New Delhi: ICANN ombudsman Chris LaHette, on Wednesday, released the results of his office’s investigation into an allegation of sexual harassment posed by a Bangalore-based female researcher earlier this month.
The verdict: While LaHette was not able to make a “definite factual finding” – primarily because he says the investigation had become “compromised” after the woman publicly identified her alleged perpetrator – he believes the “matters alleged [in the complaint] cannot be considered serious by any standard”.
The female legal researcher, who is currently a student but was representing the Bangalore-based Centre for Internet and Society at an ICANN public meeting in Morocco, had alleged that she was sexually harassed by a participant from the private sector constituency at working session on March 6th.
She lodged a formal complaint with ICANN’s ombudsman office, which, in the absence of an official anti-sexual harassment committee, looks at issues and complaints of this nature.
According to the ombudsman’s report, the incident purportedly happened when the perpetrator leaned towards the woman, took her identification tag and during a discussion about the food being served at the meeting, told her “you can go make me a cheese sandwich”.
“If in fact the action and statement were made,” LaHette notes, “it may have been a lapse of good manners and and insensitive to gender.” “Such issues need to be taken in proportion, and best practice is not to debate this in a public forum where the issues are not yet clear. I note [name redacted] does not agree with my view,” the ombudsman’s report reads.
When contacted by The Wire, the female researcher said that she had a forwarded a copy of her 14-page statement, which is referenced in the ombudsman report but has not been included in it, to the ICANN board and was hoping to lodge an appeal with the board governance committee.
“I’m catching a lot of flak and people are saying my cause has been diluted. The development of a sexual harassment policy is important and while separate from my case is still connected. What I’d like to stress is that there were no factual inaccuracies with my testimony, as suggested by the ombudsman report, and I certainly do not want any compensation or damages,” she told The Wire.

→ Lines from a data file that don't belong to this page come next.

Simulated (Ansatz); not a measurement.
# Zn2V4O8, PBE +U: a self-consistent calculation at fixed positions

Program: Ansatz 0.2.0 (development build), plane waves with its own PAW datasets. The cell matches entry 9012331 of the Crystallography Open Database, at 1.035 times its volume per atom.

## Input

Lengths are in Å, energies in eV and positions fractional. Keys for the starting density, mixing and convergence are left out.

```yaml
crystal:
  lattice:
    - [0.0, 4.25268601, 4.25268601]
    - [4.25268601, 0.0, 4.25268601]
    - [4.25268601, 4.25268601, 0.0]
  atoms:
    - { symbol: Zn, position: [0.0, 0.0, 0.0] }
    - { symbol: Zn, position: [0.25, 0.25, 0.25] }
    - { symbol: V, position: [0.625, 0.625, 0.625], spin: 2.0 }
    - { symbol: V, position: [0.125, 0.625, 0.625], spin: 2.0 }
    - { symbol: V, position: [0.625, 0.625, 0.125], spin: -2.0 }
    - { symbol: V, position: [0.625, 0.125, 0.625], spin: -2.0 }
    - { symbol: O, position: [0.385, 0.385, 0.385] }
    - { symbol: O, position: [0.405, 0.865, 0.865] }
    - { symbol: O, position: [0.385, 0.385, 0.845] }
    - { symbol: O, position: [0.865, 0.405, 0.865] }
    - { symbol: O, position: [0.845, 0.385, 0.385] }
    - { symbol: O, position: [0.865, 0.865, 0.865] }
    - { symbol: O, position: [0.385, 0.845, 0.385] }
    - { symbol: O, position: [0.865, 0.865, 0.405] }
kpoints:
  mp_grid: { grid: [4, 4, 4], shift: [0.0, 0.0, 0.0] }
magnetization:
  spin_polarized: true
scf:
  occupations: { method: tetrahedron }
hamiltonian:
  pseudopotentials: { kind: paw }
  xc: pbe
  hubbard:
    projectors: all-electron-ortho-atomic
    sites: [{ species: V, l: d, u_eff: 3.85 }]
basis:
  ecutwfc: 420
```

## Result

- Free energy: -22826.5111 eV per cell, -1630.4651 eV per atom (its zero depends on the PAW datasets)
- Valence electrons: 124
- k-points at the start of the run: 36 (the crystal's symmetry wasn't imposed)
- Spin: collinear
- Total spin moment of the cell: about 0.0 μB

The ombudsman’s report also takes issue with the fact that the female researcher publicly identified the alleged perpetrator in a public social media post as part of a more general statement on sexual harassment issues that she faced.
According to the report, while LaHette was waiting for the woman to respond to certain queries regarding the incident, she “chose to [instead] simply publish the details and circulate these widely”. “By this stage, he [the perpetrator] had been named, which seriously compromised any impartial investigation,” the ombudsman notes in the report.
A secondary issue also raised is that while the ombudsman office’s generally tries mediation or shuttle diplomacy to resolve issues, the “publication and naming of the other party makes such steps impractical.”
Lack of procedure at ICANN
This specific case, which could potentially be the first officially recorded sexual harassment complaint at an ICANN meeting, has triggered a debate within the multistakeholder community over whether the global internet body needs to establish an official sexual harassment policy and institute a diverse sexual harassment committee.
The Centre for Internet and Society (CIS), for instance, issued a strongly worded statement that pointed out how the current ombudsman process for dealing with cases of sexual harassment is “simply inadequate for rights violations”.
“Merely having an ombudsman who is a white male, however well intentioned, is inadequate and completely unhelpful to the complainint.. Periodic gender and sexual harassment training for the ICANN board [must be done] to help them better understand these issues,” the CIS statement reads.
On the issue of sexual harassment and zero-tolerance, the ombudsman’s office is in complete agreement. While the report notes that “a reference” to treating other community members with “respect and civility” could cover harassment, if the larger ICANN community wishes to adopt a harassment-specific policy, this should be taken up through the organization’s policy development procedure.